Archaeologists in high vis and hard hats are working in the excavation area at the future site of Barangaroo Metro Station. Archaeologists in high vis and hard hats are working in the excavation area at the future site of Barangaroo Metro Station.

A 180-year-old timber boat has been uncovered during excavation works for a new Sydney Metro station – the oldest boat of its kind ever found in NSW, in a State-significant heritage discovery.

The boat is believed to have been built in the 1830s and is the oldest known example in NSW of an Australian-built small European-style timber boat that once moved around the Sydney colony.

Heritage experts are working to determine the origins of the boat and record details as part of archaeological works at Barangaroo Station.

“There’s still a lot to learn about the vessel and details are being recorded so we can study it further,” maritime archaeologist Cosmos Coroneos said.

The wreck of the wooden boat is nine metres long, three metres wide and at least one metre deep.

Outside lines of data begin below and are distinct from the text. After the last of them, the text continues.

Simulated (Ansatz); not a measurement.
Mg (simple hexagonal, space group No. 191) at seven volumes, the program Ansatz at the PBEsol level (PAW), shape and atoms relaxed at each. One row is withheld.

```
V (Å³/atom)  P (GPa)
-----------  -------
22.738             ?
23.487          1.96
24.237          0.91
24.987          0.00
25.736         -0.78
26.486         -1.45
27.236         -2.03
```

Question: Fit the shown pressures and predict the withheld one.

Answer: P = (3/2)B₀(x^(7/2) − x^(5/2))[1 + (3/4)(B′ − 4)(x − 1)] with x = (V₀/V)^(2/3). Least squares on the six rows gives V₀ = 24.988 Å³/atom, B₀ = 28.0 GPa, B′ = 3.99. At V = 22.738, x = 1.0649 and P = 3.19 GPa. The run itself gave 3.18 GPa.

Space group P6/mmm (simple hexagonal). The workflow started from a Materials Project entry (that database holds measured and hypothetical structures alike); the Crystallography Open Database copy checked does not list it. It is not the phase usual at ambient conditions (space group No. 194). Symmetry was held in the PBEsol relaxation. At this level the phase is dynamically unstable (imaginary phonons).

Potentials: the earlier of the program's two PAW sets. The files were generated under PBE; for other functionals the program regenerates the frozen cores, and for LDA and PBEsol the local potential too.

Wood samples have revealed it is made from Sydney Blue Gum, Stringybark and Spotted Gum, which would have been sourced in the Sydney basin.

It was built using the clinker technique, where the planks that make up the hull overlap and are held together with small iron fastenings and possibly tree nails.

The boat was found on a small area of beach which formed between the Cuthbert’s shipyard (1850s) and remnants of Langford’s privately built wharf. The beach was used to store old boats to recycle or reuse them.

An 1850s seawall made of stone blocks was also found nearby, and it’s likely the boat was buried in the sand some time before the seawall was built.

“Small boats like this would have been like the ute of the day, ferrying goods to different locations around Sydney Harbour and even up and down the coast to other settlements,” Mr Coroneos said. 

“From what we can tell it was over-engineered, but its finish was rough. This small vessel was designed to take on the big seas but not expected to have a long working life.”

Conservation specialists, engineers, maritime archaeologists and the NSW Office of Environment and Heritage have been working together to plan the best way to try to retrieve the boat in one piece.

“It will be a delicate operation as the boat is fragile due to the length of time it has been buried,” Mr Coroneos said.